If you’re an adrenaline junkie this post is for you. One of the scariest things I’ve ever done on my travels was cycle 64km on the worlds most dangerous road, the ‘Death Road’ in Bolivia. The official name for the road is The Yungas Road but the locals tend to call it ‘El Camino Del Muerte’ which translates to the road of death. This nickname is no exaggeration, as almost 300 people are estimated to die using this road each year. It is not for the faint hearted.
With statistics this high you would think people would stay well clear from this ill-fated road but you may be surprised to learn that this is one of Bolivia’s most popular tourist attractions with over 25,000 people willingly cycling down the death road each year, myself included. I won’t lie, I was terrified the entire time, my knuckles white from gripping my handle bars so tightly (and even now, looking back at pictures to write this article makes me feel a little nauseous) but what’s life without a little risk and danger, hey?
The Death Road was built in the 1930’s and since that time has claimed the lives of around 300 people each year. At a quick calculation that estimates to be around 20,000 people in the last 80 or so years. With a stretch of road of no more than 64km this means one death every 3 metres. That is pretty crazy statistics!
In the last ten years over 18+ tourists have died following this popular tourist path. It’s crazy to think that something as simple as an overlooked stone could add you to this statistic.
Most backpackers choose to cycle the death road with the company Gravity, who are the most well-known tour company in La Paz. We chose to cycle with Barracuda instead as they were quite a bit cheaper and also had great reviews. Whoever you choose to go with, be sure to ask your fellow travellers for their opinions and advice and shop around. Safety is the most important factor at the end of the day. In 2012 we payed 450 Bolivianos for the tour which at the time was around $60 AUD but with current exchange rate is almost $90.

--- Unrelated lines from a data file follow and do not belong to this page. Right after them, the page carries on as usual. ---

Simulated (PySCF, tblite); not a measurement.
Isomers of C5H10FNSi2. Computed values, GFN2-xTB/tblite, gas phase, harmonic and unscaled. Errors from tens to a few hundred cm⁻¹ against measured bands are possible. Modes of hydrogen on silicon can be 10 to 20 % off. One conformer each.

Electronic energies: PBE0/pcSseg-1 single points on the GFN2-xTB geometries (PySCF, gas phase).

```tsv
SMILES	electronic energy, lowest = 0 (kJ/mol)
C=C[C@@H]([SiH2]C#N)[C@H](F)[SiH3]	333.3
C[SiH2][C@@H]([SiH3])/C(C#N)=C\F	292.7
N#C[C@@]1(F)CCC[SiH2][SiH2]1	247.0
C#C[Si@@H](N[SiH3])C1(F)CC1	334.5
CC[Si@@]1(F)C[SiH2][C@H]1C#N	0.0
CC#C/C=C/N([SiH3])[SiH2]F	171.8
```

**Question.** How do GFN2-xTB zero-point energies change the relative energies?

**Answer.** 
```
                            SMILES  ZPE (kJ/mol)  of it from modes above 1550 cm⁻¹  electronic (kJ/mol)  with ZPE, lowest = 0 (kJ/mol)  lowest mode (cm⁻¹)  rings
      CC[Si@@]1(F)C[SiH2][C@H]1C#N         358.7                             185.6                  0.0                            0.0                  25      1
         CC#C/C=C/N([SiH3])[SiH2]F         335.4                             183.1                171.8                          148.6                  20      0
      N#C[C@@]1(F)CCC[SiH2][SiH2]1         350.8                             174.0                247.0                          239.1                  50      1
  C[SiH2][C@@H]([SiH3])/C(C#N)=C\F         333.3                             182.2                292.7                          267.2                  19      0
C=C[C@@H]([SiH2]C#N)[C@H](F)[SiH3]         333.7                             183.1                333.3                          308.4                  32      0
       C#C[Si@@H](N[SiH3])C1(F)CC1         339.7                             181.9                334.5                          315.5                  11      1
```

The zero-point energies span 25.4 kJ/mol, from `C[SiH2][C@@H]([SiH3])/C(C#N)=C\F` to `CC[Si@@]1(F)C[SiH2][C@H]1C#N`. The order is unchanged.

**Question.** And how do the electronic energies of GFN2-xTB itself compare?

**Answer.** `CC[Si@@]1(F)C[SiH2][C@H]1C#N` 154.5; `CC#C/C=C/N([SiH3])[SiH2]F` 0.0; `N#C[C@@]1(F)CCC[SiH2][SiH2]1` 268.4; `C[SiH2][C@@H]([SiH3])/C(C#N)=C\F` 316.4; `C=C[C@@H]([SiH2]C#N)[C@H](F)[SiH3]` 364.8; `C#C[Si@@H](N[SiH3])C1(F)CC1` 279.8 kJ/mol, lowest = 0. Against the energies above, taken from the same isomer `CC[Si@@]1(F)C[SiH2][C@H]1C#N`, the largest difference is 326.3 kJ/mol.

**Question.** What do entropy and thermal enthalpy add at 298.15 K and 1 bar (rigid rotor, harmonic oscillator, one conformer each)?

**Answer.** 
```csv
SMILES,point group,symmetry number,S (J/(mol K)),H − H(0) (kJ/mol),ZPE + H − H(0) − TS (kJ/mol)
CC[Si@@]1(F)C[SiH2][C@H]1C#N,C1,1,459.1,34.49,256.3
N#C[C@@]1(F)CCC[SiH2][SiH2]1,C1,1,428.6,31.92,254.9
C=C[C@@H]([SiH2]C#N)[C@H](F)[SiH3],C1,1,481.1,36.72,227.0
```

At 7.30am you’ll meet your group (usually no more than seven people per guide) at a local cafe in La Paz where they’ll provide you your gear (windbreaker outfit, gloves, full-face helmet, goggles, knee-pads, bike etc) and then drive you an hour to the start of the route.
You will potentially have to take a sip of 97% pure alcohol to give thanks to Pachamama (mother earth) which is a tradition Bolivians do before any journey. This may also explain why there are so many drunk drivers on Bolivian roads, just saying….
It’s important to note that whilst the route is 64km long, 90% of this is downhill so you don’t need to be overly fit to take part in this activity.
The first 20km are easy, you’ll be riding down paved, tarmac roads with sweeping views of the Andes mountain range. This part is included so you can get comfortable with your bike before the challenge of the Death Road begins.
From snow-covered mountains and plains to the steamy Amazonian rainforest you’ll reach the Death Road, a mere 3 metre wide (as wide as a car) dirt/gravel road which is cut precariously into the mountain side. Bolivians normally drive on the right side of the road but on the Death Road they drive on the left so that the driver can see the vehicles outside wheel, which means you’ll be required to cycle right next to the edge of the cliff, with sheer drops of 1000+ metres and no guard rails to protect you.
Visibility can be hard with mist, low cloud and dust frequenting the area. As you cycle you’ll regularly see markings to symbolise where people lost their life.
You will end the cycle at the town of Coroico. You will have lunch, be given the option to swim in either a pool or the river and have warm showers. From here you can either choose to stay in Coroico and either volunteer at the animal sanctuary La Senda Verde, stay a few days in the local town or return to La Paz in the bus with your group. Note that this means you will have to drive back up the Death Road…
Don’t believe it’s that scary? Watch this sad video of a bus falling off…
We decided to stay in Coroico before taking another bus to Rurrenbaque to visit the Amazon Rainforest. No one told us until afterwards that the bus ride from Coroico to Rurrenbaque is far scarier than the ‘cycling section’ of the Death Road. Our tyres were half off the edge of the cliffside the entire time. Knowing now what the road is like I would 100% not recommend this option, but the choice is yours.
I will write a blog post soon on Rurrenbaque, if you are interested.
Note that the wet season in Bolivia is between December and March and so the road is much more dangerous. If this looks like an activity you’d like to do try and do it before or after these months, both for your safety and the guides.
The Death Road is truly the most dangerous road in the world and definitely one of the scariest things I’ve ever done (if not the scariest). My 21 year old self was far braver than I am now and I don’t know if I would do it again given the chance but I do love to live by the idea of trying everything once and I’m glad that I had this experience as it so unique.